In fact, it seemed that nearly everyone we met was vitally concerned about our wellbeing, and most curious to know whether we were receiving a nice reception.
Man, were we ever.
On top of everything, the weather was delightful, and the sunset on my final Halifax paddle was as gorgeous and colorful as any we’ve seen since leaving Seattle. It will remain one of my favorite souvenirs. In fact, the entire crew left with a stack of them, with signed copies of a brand-new book whose subject is near and dear to my heart – Page Fright: Foibles and Fetishes of Famous Writers – personally inscribed to each of us by the great Halifax writer and Ocean Watch supporter, Harry Bruce, being right at the top of the list.
Our final Halifax chore was taking on fuel and we did so at a most appropriate spot: the docks of the Royal Nova Scotia Yacht Squadron, the oldest established yacht club in North America and the second oldest (behind the one in Cowes, England) of only seven Royal Squadrons in the world.

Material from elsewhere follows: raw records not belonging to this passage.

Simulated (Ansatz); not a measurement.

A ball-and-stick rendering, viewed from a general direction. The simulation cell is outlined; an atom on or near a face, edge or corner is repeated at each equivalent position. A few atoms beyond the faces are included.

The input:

Like everywhere else in Halifax, a couple of club members came by to talk about our voyage and make sure everything was okay, which it continued to be. Just across the way was the good ship Philharmonic, looking as tidy as the day before. Finally, one salty dog insisted on walking us over to the clubhouse, where we retired briefly to the bar to raise a toast of thanks to the city of Halifax and Canadians in general. What great people. What a great place.
Then, too soon, we untied the dock lines; had one last, long look; and set sail for the shores of the USA.